Tier 1: Designated growth areas (like downtowns) where Act 250 review is largely eliminated to streamline housing.
Tier 2: Most of the state, where existing rules generally apply.
Tier 3: Critical natural resource areas, where development of any size will require review.
Crucially, Act 181 did not immediately transfer appeals to the new LURB. According to the Vermont Chamber of Commerce, this was a hard-fought compromise. Instead, the law mandated the LURB to conduct a comprehensive study—due to the legislature by November 15, 2025—on this very question. According to the study’s official mandate, the LURB must recommend whether appeals should be transferred to it or stay with the court, how to consolidate permits, and how to expedite housing appeals.

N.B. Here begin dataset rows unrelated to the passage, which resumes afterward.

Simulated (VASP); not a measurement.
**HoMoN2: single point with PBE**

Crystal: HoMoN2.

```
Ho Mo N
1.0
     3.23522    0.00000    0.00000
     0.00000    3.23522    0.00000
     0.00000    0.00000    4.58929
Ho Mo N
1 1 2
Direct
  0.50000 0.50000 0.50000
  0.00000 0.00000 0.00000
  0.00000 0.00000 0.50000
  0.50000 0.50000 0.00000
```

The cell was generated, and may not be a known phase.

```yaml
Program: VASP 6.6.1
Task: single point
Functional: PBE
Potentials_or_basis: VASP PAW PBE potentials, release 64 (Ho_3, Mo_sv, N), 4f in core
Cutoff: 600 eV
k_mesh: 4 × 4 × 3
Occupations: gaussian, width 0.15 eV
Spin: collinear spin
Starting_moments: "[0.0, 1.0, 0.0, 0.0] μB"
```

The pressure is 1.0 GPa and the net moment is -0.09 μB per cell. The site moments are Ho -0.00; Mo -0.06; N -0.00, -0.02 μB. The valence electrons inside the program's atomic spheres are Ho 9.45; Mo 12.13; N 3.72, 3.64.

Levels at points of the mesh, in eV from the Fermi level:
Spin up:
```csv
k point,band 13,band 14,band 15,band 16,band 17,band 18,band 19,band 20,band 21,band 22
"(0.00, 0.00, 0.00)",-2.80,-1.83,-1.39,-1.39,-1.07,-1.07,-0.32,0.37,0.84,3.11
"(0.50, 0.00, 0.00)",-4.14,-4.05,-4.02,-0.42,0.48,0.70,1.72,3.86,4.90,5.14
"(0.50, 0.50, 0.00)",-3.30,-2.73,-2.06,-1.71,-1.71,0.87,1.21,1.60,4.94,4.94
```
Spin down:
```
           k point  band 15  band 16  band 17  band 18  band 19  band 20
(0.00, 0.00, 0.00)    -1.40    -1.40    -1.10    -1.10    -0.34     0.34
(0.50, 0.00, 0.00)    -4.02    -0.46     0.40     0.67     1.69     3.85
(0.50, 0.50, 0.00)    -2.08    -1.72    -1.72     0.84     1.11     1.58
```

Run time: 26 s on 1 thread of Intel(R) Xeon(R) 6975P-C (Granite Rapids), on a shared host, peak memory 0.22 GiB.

The Great Debate: Who Should Hear Appeals?
The LURB’s study, which includes a draft report released in October 2025 for public comment, is navigating a deep divide between Vermont’s major stakeholders.
The Case for the Court: Judicial Rigor
Led by the Vermont Chamber of Commerce, the state’s business and development community argues strongly for keeping appeals in the Environmental Division.
The Chamber has stated that a “legal appeal of a complicated development process requires a legal review in a court.” They have called the proposal to move appeals to the LURB a “poison pill,” expressing deep concern that a “politically appointed quasi-judicial board” lacks the necessary legal expertise and separation of powers. This position, which was also supported by the Vermont Association of Realtors, emphasizes the need for procedural due process and the formal protections of a courtroom.
The Case for the Board: Administrative Expertise
In direct opposition, the Vermont Natural Resources Council (VNRC) and other environmental advocates argue for returning to an administrative model.
The VNRC’s position is that a professional board would make the process more “consistent, efficient, and accessible to citizens.” They argue the current court system is “expensive” and “burdensome,” and that its case-by-case focus has led to a “stagnation” of Act 250 precedent, unlike the old Environmental Board which provided broad policy guidance.
The Hidden Hurdle: ‘On-the-Record’ Review
A critical detail in this debate, as highlighted in legal analysis by MSK Attorneys, is the standard of review.
If appeals move to the LURB, they would likely no longer be de novo (a new trial). Instead, they would be “on-the-record.” This means the LURB would only review the record from the District Commission hearing to check for errors.
This sounds more efficient, but legal analysis points out a major consequence: the initial District Commission hearings would have to become much more formal and trial-like. All parties, including citizen groups, would need to hire lawyers and expert witnesses for the first hearing, because any evidence or argument not “on the record” could not be brought up on appeal. This could, paradoxically, make the process more expensive and less accessible for the very citizens advocates hope to empower.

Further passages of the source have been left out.